Does Social Democracy have a Future? A Debate

With both statist and market-based models of governance having failed at a time of enormous challenges, especially #climatechange, where do we turn? Socialism remains a grand idea, but its transformational nature ensures that the struggle to achieve it would be lengthy, divisive and highly conflictual. Even then, the outcome of a struggle for socialism would remain uncertain – would the new model avoid the excesses of the old? And so many progressives turn to #socialdemocracy. But of course social democracy is in crisis too, discredited in many countries by its semi-conversion to neoliberalism. What is the best path forward to reclaim the earlier promise of social democracy in an age of widespread cynicism and withdrawal from politics?

A recent debate between Martin O’Neill and Neal Lawson on this subject is highly illuminating. Both are committed to building a future for the democratic left. Their implicit frame of reference is Europe. However, with the old distinction between developed/less developed, First World/Third World increasingly irrelevant, the debate is of broader significance. It indeed mirrors similar differences of opinion within the democratic left of the global south as well.

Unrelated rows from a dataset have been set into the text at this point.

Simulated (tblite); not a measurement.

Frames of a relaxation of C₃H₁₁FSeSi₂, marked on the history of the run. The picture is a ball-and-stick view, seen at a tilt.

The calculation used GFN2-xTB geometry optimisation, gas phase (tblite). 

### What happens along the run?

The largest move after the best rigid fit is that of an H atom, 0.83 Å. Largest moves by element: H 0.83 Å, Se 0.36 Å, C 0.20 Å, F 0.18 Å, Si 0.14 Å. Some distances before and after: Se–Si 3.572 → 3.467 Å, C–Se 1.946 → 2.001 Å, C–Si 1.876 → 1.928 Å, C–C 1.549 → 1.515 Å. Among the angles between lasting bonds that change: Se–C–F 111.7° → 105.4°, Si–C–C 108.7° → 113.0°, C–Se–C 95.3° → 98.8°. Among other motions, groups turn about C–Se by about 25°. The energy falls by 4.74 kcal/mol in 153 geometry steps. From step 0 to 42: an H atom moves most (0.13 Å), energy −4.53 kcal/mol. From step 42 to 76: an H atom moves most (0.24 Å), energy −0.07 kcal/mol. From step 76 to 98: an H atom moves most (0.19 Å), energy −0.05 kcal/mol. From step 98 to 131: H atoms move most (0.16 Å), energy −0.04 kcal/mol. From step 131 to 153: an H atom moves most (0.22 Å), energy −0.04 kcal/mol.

The debate begins with polarized positions, but what is particularly interesting is that the differences narrow as the exchange draws toward its end. O’Neill adheres to a more traditional statist/top-down approach in which social-democratic parties regain their self-confidence in pressing their vision. Lawson adopts a “post-materialist” conception that is essentially a society-centric, bottom-up and participatory model. But as the debate continues, the positions converge in what is close to a synthesis of the two outlooks. Interestingly, the recent experience of Podemas (Spain) and Syriza (Greece) enters into the discussion, as it should in any debate about the future of social democracy. (Whether the two parties should be understood as social democratic at all is an important question; regardless, these experiences are central to the future of the democratic left.) The debate concludes in a balanced view of the role of the state and society in any social-democratic experiment that is capable of regaining the commitment and enthusiasm of citizens and constructing a more egalitarian, sustainable and secure future.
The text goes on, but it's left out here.